8 Wacky Trends in Fashion History

Fashion history is full of trends that come and go with the times. While we may be familiar with trends today, history has seen strange, impractical, and dangerous fashion.

Apr 29, 2023By Madison Whipple, BA History w/ Spanish minor

wacky trends in fashion history


We’ve all fallen victim to older generations who become aghast when you tell them that these jeans are ripped and tattered by design. Fashion trends throughout history have been criticized, whether it be the length of flapper dresses, the height of stilettos, or the high and frizzy hair of the 1980s, but they are trends because of the following they gain, for however short a period. Fashion is a lasting tradition, but trends are often short-lived. What was fabulous five years ago may seem strange to us today, even more so when we look further back in history. Here we will look at 8 trends that live infamously in fashion history.


1. Crinolines

huge crinoline skirt
An exaggerated example of a crinoline, via the Molly Brown House Museum, Denver


The crinoline, or the hoop skirt, was a form of petticoat that became popular among the wealthy in the 19th century. Victorian women were obsessed with the appearance of a tiny waist, and one way to achieve this was to make a skirt look like an inflated balloon. Crinolines evolved from earlier fashion trends, namely the verdugada or farthingale of Spanish fame and the French panniers, or side hoops, worn throughout the 18th century. The farthingale extended the circumference of the skirt around the waist of the wearer, which made the skirt fall straight down around the structure of the farthingale. Panniers were structurally similar to crinolines, except that they only made the skirt wider around the sides and kept the front and back flat.

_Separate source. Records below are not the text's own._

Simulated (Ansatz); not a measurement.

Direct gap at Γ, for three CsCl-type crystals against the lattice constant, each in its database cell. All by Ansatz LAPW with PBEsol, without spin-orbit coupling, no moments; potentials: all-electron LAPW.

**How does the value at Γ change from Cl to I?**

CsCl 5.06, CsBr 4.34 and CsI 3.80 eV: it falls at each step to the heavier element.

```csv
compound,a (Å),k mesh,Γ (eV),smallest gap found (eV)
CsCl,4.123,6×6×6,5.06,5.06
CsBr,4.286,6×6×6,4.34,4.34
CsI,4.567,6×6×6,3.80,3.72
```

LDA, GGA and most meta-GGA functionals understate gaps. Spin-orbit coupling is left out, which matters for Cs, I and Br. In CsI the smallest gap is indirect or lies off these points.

fashion history crinoline cage
A crinoline from 1860, via The Metropolitan Museum of Art, New York


Crinolines were initially made of stiff horsehair but eventually were made of thin steel or whalebone to relieve some of the weight and thickness of the traditional petticoat. The larger the crinoline, the more wealth a woman was assumed to have, thus making crinolines impossibly large and seemingly difficult to navigate. Women in the Victorian era had trouble passing through doorways, and gendered chairs came into fashion due to women’s wide skirts. Men’s chairs had arms, and women’s chairs did not because their skirts could not fit between them.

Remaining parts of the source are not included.